Talk To Me star Zoe Terakes speaks out after film is banned in Kuwait over actor's gender
"Eliminating trans actors on screens will not eliminate trans people," Terakes said in a statement on the A24 horror film's ban
After demanding that Warner Bros. remove all “alleged LGBTQ-related narration and dialogue” from Barbie if the studio ever wanted Greta Gerwig’s blockbuster to screen in Kuwait (and a slew of other Middle Eastern countries), censors in what is reportedly the region’s toughest market (per The Hollywood Reporter) have gotten even stricter.
Over the weekend, THR reported that A24's newest hit Talk To Me had been blocked from release in Kuwait. (The film has already been released without edits in all other countries in the region.) However, unlike other recent films to receive this same treatment (including Spider-Man: Across the Spider-Verse, Everything Everywhere All at Once, Thor: Love and Thunder, Lightyear, Doctor Strange in the Multiverse of Madness, Eternals and West Side Story), the Australian horror flick wasn’t blocked for any on-screen LGBTQ+ themes or storylines.
According to both THR and The Guardian (who separately confirmed the information), the film was blocked purely due to the identity of trans nonbinary actor Zoe Terakes, who plays a character whose gender is never actually mentioned in the film. This is reportedly the first time Kuwaiti censors have blocked a film for this reason—an unnerving message for an already heavily-threatened community in the country.
Terakes took to their social media Sunday evening to post a lengthy statement on the ban.
“[O]ur film doesn’t have queer themes. Our film doesn’t actually ever mention my transness, or my queerness. I am a trans actor who happened to get the role. I’m not a theme. I’m a person,” they wrote.

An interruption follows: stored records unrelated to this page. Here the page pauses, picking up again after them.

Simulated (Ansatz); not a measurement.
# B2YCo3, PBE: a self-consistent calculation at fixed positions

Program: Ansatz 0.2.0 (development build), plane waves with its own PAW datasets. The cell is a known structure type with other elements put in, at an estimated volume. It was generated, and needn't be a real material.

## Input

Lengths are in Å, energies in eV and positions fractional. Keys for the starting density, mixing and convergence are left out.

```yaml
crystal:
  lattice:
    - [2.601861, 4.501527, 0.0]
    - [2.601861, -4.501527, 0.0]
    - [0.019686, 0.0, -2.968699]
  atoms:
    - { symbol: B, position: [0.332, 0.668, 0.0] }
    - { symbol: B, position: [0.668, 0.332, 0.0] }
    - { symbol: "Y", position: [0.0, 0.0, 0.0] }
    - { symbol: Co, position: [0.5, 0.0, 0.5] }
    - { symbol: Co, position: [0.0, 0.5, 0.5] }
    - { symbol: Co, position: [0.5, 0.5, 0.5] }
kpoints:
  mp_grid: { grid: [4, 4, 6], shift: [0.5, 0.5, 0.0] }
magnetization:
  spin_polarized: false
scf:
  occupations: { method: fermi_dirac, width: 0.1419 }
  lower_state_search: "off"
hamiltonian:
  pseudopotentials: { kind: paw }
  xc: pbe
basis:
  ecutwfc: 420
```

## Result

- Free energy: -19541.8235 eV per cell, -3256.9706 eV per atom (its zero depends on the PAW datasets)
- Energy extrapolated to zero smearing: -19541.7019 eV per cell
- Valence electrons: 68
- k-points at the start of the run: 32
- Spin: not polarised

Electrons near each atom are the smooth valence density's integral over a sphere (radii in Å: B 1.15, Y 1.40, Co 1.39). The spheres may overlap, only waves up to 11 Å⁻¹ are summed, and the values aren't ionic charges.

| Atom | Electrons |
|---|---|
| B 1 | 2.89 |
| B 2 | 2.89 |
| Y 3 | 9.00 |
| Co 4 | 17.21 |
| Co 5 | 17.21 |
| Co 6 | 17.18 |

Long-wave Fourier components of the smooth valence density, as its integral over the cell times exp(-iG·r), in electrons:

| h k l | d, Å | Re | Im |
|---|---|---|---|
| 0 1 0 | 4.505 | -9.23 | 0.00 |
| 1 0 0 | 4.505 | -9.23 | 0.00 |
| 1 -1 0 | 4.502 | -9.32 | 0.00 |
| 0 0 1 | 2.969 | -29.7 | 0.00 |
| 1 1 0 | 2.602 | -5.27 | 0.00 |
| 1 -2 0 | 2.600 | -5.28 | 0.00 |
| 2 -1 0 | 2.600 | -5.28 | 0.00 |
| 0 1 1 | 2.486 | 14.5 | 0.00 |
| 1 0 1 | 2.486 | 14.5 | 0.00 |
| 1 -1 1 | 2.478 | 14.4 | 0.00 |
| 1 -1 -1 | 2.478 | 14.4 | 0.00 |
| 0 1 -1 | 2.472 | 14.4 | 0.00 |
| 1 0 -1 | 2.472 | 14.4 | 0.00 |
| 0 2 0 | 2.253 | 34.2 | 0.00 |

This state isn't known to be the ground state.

“This is a new precedent. It is targeted and dehumanising and means to harm us,” they continued. “As much as it is very sad to be on the receiving end of this, what is even more heartbreaking is what this precedent means for the queer and trans people of Kuwait.”
They continued:
Representation is hope. Representation is a light at the end of the tunnel, a reason to keep going, something to hold onto in the dark, a voice that whispers things can be better than they are. Eliminating trans actors on screens will not eliminate trans people (as much as the government of Kuwait wishes it would) but it will eliminate a lot of hope. And hope is such a large part of how we live as marginalised people. It’s how we learn to move through the hatred and the mistreatment and the violence.
Causeway and Bankside—the film’s production company and international distributor respectively—also issued a statement in support of Terakes: “We stand in solidarity with Zoe Terakes following the decision by Kuwait to ban the film Talk to Me. Zoe has made their own statement, which we fully support, and we are immensely proud of their involvement in the film.”